Sunday, September 9, 2012

First (Third?) Impressions

Like every child of the 1990s, I love Harry Potter. But several things about the books have always bothered me: (1) If Europe's Christians decided to make witches and wizards their bitter enemies for several hundred years, why does the (witchcraft and) wizarding world still celebrate Christmas? (2) Are Muggle-born children really ready to give up their entire culture at age 11 and never look back? (3) Dumbledore's explanation aside, isn't it immoral to not share the "technological" advances of wizards with the rest of the world? It's this last one that irks me the most, though. Not because 100 million people died from the Spanish flu, which a quick spell could have healed, but because every time I travel, I think to myself, "Damn, I really wish I could apparate."

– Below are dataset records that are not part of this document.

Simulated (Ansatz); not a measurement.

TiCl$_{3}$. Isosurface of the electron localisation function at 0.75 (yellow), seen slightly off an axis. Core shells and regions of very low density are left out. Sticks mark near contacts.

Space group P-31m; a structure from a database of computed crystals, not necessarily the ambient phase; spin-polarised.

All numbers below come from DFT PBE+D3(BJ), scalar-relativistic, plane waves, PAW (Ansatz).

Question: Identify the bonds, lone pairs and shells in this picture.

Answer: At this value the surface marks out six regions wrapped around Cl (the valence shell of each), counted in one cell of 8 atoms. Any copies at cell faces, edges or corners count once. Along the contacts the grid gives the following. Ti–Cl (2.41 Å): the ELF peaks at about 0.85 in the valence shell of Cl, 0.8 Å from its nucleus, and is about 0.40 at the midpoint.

This trip was no different. There weren't any specific problems to point to -- there was a brief moment of panic when I thought the baby behind me would cry during the entire seven-hour flight from New York to London, but her parents quickly subdued her. I just do not travel well. Arriving in Vienna after twenty hours of flying, I felt like a zombie.

But getting to the Vienna airport was the easy part of the trip; it was from the airport to my dorm that felt like an odyssey. I was able to carry my bags to the S-Bahn platform without incident, thanks to a very handy airport renovation that transformed the entrance from a staircase to a ramp (seriously, Flughafen Wien, ein herzliches Dankeschön, that was the best Umbau ever!). From the platform, I stared jealously at the business travelers taking the City-Airport-Train, who were just rolling their bags onto the car. Because I'm a (wannabe) Wienerin, dammit, and Wieners* save money by taking the S-Bahn. The S-Bahn with a very high set of steps that bags must be carried up in order to board.

After the S-Bahn, then you take the U-Bahn ... but not to bed. No, if you're staying in an ÖAD-Heim, and you arrive after noon, you have to first travel to the office of the friend who picked up your keys for you because the Büro wouldn't be open by the time you arrived. Because, obviously, people who are flying internationally to get to Wien, which is -- get this! -- EVERY KUNDE OF THE ÖAD, can easily make sure that they arrive early in the morning. Even when they have to catch multiple flights that day.

But I finally reached my dorm. It's in the 15. District, by the Gürtel. By day, it's a quiet, unobtrusive neighborhood made up mostly of immigrant families. At night, however, the street facing my window turns into a drag strip. At least every 15 minutes one of the cars stopped at the traffic light outside our Heim starts blasting that Gotye song, and really late, you hear the last snippets of someone's drunken night: couples fighting over who made a pass at whom at the bar that night,  that awkward moment when you try to get a girl to come up to your apartment and she refuses, and making sure your stumbling drunk friend, who's at the point where the only word she can say is "Oida," gets home safely. So far, it's been more amusing than annoying, but I can imagine that this might get old if I were staying here the entire year.

Luckily, however, I'm moving into a dorm that caters more toward Austrian students at the end of the month. Because this is my other issue with the ÖAD-Heim: No one speaks German. For everyone else, that's not a problem. I can certainly imagine if I were a Slovakian student (like my roommate), attending  a Slovak-speaking university with other Slovakians, it would be exciting to spend my Auslandssemester at a dorm with people from all over the world, speaking a world language like English. But I'm not. I don't need to go abroad to meet people from all over the world -- I went to one of the most diverse universities on the planet. And I've spoken English since the age of 2.

Till the end of the month, though, I'm going to make the best of it. And I do enjoy talking to the people in my Heim. Like last night, when I played a round of everyone's favorite game, "Listen to People from Non-Democratic Countries Describe Their Political Systems!" with my flatmate from Singapore.**

I also had a brief moment of panic when I thought our Heim didn't allow you to trenn your Müll (which is a fancy Austrian way of recycling). But then I found a garbage can with multiple compartments under the sink, and the world was as it should be once again.



* Yes, I know. It's funny at first; get over it.
** The best one is still from an Iranian, who told me: "Yeah, so we're a democracy. But the Supreme Leader can just change the laws whenever he wants."